Let $X$ be a Banach space and $(x_n)_n\subset X$ a sequence s.t. $\sum_{n\ge 1}||x_n||<\infty$. I want to show that $\sum_{n=1}^\infty x_n$ converges in $X$.
Proof Since $\sum_{n\ge 1}||x_n||<\infty$, we deduce that $||x_n||\rightarrow 0$, thus for all $\epsilon >0$ there exists $N\in \Bbb{N}$ such that for all $n\geq N$, $$||x_n||<\frac{\epsilon}{l-(k+1)}$$for some $l,k\geq N$.

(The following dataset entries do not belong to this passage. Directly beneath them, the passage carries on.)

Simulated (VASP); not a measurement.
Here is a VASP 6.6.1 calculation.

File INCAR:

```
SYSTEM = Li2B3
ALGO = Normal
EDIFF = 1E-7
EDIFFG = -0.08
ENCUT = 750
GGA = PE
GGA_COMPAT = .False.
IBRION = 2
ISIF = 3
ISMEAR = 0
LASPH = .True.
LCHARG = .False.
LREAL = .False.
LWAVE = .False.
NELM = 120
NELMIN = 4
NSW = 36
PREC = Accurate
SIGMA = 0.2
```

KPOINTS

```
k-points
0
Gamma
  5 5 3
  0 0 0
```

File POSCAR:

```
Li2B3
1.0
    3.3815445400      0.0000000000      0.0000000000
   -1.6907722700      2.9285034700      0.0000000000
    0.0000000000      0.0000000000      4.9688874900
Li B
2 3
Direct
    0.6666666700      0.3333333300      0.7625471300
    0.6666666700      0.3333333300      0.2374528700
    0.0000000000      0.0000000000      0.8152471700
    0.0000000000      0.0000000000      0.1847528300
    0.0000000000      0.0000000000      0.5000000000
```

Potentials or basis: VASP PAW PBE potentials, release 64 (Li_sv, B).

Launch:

Now consider $S_m=\sum_{n=1}^m x_n$. Let $\epsilon >0$ and pick $M=N$, then for all $l,k\geq M$ (assuming W.L.O.G. that $k<l$)$$||S_l-S_k||=\left|\left|\sum_{n=k+1}^l x_n\right|\right|\leq\sum_{n=k+1}^l ||x_n||\leq \sum_{n=k+1}^l \frac{\epsilon}{l-(k+1)}=\epsilon$$So in particular $(S_m)_m$ is a cauchy sequence and since $X$ is complete we conclude that $\lim_{m\rightarrow \infty}S_m\sum_{n=1}^\infty x_n$ converges in $X$.
Is this argument valid?
You need to use the stronger fact that $$\sum_{n=1}^\infty \|x_n\| < +\infty$$ whereas in your proof you're only using the weaker implication that $\|x_n\|\to 0$. With that assumption alone (i.e replacing the convergence of $\sum_n \|x_n\|$ to just $\|x_n\|\to 0$), the result doesn't hold. An easy counterexample can be realized by taking $X=(\mathbb{R},|\cdot |)$ and $x_n = 1/n.$
Now to prove the claim, you'll need to use the fact that the convergence of the series of norms implies that the sequence $T_n = \|x_1\| + \dots + \|x_n\|$ is Cauchy. So for $\varepsilon > 0$ there exists some $N\in \mathbb{N}$ such that for all $n, m \geq N$ $$\sum_{i=n+1}^m \|x_i\| < \varepsilon$$ The triangle inequality shows that $S_n = x_1 + \dots + x_n$ is Cauchy and therefore converges (due to $X$ being a Banach space).